A name is not a definition. Artificial selection is a subset of natural selection. Humans are natural components of the environment for the thing being selected.
With no definition for "Not natural", you render the word "Natural" essentially meaningless- turning it into a "valid" adjective encompassing everything.
Which, for reasons that should be obvious, makes it problematic as a word for promoting certain types of food. Since humans are components of the ecosystem, twinkies are technically "natural", right?
"Natural" has more than one definition, dependent on its context. In some definitions of the word "natural", yes, twinkies are technically natural. In the more colloquial senses they are not. I prefer the more technical sense: since humans are derived from nature, they are natural, hence anything they do is natural. Unless you subscribe to some sort of man/nature metaphysical duality I don't see how you can argue that humans are not natural.

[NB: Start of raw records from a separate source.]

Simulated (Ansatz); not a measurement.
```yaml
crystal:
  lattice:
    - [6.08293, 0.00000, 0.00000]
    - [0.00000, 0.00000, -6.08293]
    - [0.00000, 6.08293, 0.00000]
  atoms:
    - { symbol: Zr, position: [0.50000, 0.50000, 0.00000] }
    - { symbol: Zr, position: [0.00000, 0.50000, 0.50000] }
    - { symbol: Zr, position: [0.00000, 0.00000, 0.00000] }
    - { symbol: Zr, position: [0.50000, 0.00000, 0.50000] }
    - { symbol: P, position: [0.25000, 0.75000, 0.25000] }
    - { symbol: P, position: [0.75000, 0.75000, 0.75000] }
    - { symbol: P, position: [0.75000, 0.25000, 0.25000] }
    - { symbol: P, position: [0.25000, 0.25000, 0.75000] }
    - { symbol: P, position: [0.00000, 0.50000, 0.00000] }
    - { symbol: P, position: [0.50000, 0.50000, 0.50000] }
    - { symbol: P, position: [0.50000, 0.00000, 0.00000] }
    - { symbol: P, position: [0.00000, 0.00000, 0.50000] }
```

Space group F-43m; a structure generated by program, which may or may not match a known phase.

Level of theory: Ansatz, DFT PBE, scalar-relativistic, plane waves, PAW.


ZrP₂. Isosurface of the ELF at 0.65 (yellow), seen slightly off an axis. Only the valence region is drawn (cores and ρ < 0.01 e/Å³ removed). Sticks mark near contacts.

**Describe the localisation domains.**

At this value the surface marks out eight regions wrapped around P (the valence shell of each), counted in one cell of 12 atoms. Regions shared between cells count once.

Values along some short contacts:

Twinkies are made from the same atoms as everything else. A glucose molecule assembled by a hypothetical atom arranger is indistinguishable from one synthesized in an organism. Twinkies are ultimately derived from nature, just as humans are ultimately derived from nature. Twinkies are a result of the congruence of multiple ideas that have evolved by natural selection. Among others, the ideas of refining and processing the chemical products of plants and animals, and how to make a twinkie-like baked good. Twinkies did not spontaneously appear in a vacuum.
Regardless of the words we use, the core idea of what we term "artificial selection" is a subset of the core idea of what we term "natural selection".